Nulla Osta

In recent days, at least one errant Anglican cleric has written to members of the faithful that, having received a letter of notification of the receipt of a decision nulla osta from the Congregation for the Doctrine of the Faith, that he "has been accepted for ordination to the Roman Catholic priesthood."

This is absolutely false.

The decision of nulla osta simply means that, based on the dossier submitted to the CDF, there appears to be no canonical impediment to ordination in the Catholic Church.  The letters presently emanating from an office in the Archdiocese of Washington make it perfectly clear that this finding simply allows the individual concerned to continue in the "evaluation process."

Further, let it be known that it is the policy of The Anglo-Catholic to refrain from publishing the names of Anglican ministers who have, or have not, received a letter of notification of nulla osta — or those few who have received a letter stating that their application has been denied.

For the moment, these decisions should remain confidential between the CDF, the Archdiocese of Washington, and the Anglican priest and community involved.  Unless and until it be discovered that there is any impropriety or a decision made which seems to grievously impact the mission or integrity of the future Ordinariate, this will remain the policy of the blog.

Author: Christian Clay Columba Campbell

Christian Clay Columba Campbell is a Roman Catholic of the Anglican Use. As Senior Warden of the Cathedral of the Incarnation (Orlando, FL), he organized the process by which the parish accepted the Apostolic Constitution Anglicanorum Coetibus, petitioning to join the Catholic Church. The Anglican Cathedral is now the Church of the Incarnation in the Personal Ordinariate of the Chair of St. Peter. He is also the CEO of Three Fish Consulting, LLC, an Information Technology consultancy based in Orlando, FL. He can be reached via email at ccampbell at threefish dot co.

9 thoughts on “Nulla Osta”

    1. Indeed, his web post made it clear that he understands the process as you describe it. In fact, it was I that needed reminding by a friend last week!

  1. Yes, the nulla osta as a "finding simply allows the individual concerned to continue in the "evaluation process." That said, perhaps brother Anglican cleric in his enthusiasm at receiving the CDF's green light to proceed in the ordination process was merely responding with understandable exuberance that the silence on his application was lifted and now her knows his footing in the process toward ordination as an ordinariate catholic in more sured.

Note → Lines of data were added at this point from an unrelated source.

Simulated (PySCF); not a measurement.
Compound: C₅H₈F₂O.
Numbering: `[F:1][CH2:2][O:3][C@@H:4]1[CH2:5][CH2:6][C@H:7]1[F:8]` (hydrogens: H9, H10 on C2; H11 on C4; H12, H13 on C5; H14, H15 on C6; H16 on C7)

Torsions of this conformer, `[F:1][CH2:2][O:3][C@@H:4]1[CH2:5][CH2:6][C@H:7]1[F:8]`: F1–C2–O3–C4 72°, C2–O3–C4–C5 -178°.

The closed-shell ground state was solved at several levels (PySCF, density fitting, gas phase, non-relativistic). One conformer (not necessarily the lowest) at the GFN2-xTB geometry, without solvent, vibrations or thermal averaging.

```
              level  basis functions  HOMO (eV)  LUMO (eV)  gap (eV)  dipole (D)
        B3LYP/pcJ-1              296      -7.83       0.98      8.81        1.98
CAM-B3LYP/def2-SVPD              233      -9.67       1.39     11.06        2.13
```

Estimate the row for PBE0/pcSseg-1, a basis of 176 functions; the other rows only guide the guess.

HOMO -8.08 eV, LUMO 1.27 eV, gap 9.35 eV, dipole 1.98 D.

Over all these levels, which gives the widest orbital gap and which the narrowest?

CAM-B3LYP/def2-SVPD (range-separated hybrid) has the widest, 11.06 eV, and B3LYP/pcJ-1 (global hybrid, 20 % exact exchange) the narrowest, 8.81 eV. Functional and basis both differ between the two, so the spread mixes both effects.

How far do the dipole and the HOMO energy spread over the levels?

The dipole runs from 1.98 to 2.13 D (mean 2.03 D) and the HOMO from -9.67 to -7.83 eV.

    Certainly, the clarification is well taken. Worse would be that an Anglican cleric would receive a dulla osta then later be disqualified. God willing, our Anglican brothers will receive the grace required to enter into full ministerial service as Catholics in full communion with Mother church.

  2. Had a power outage on the laptop in mid message, so I'm not sure what, if anything will be posted.

    What I was going to say is this: in my experience, life-long Roman Catholics who know that I have applied for Holy Orders in the Ordinariate will ask, "When do you find out where you'll be assigned?" They appear to have an image in mind of the only ordination process they know of, namely the process for all other Latin Rite seminarians. I have explained to people who ask me that my dossier has been sent and that it now being reviewed. If I receive a response of nulla osta, it will mean that there is no obstacle to my being ordained.

    I still find that most life-long Roman Catholics seem to regard the whole affair of convert married priests and Anglican patrimony a mysterious, vague kind of thing they have difficulty understanding. It is unprecedented, at least in our lifetime, and most likely unexpected.

  3. I think the excitement of these pre-Ordinariate days is leading some to leave their thinking caps at home. I am certain that the cleric in question knows now the meaning of nulla osta, if he ever didn't. I'd be curious to know what criteria are used to establish nulla osta. I am certain that the regularity of the marital state is considered, bona fide Anglican ordination and service, and education. But since the nulla osta is a prerequisite to criminal background check and psychological evaluation, what else would there be?

    1. Whether or not they are a former RC; when and in what state (lay or clerical) they became Anglicans and why they left the Catholic Church..

      1. In England one candidate did not receive a nulla osta because he is a High Court judge. He was permitted to become a deacon with the prospect of priestly ordination on retirement from the bench.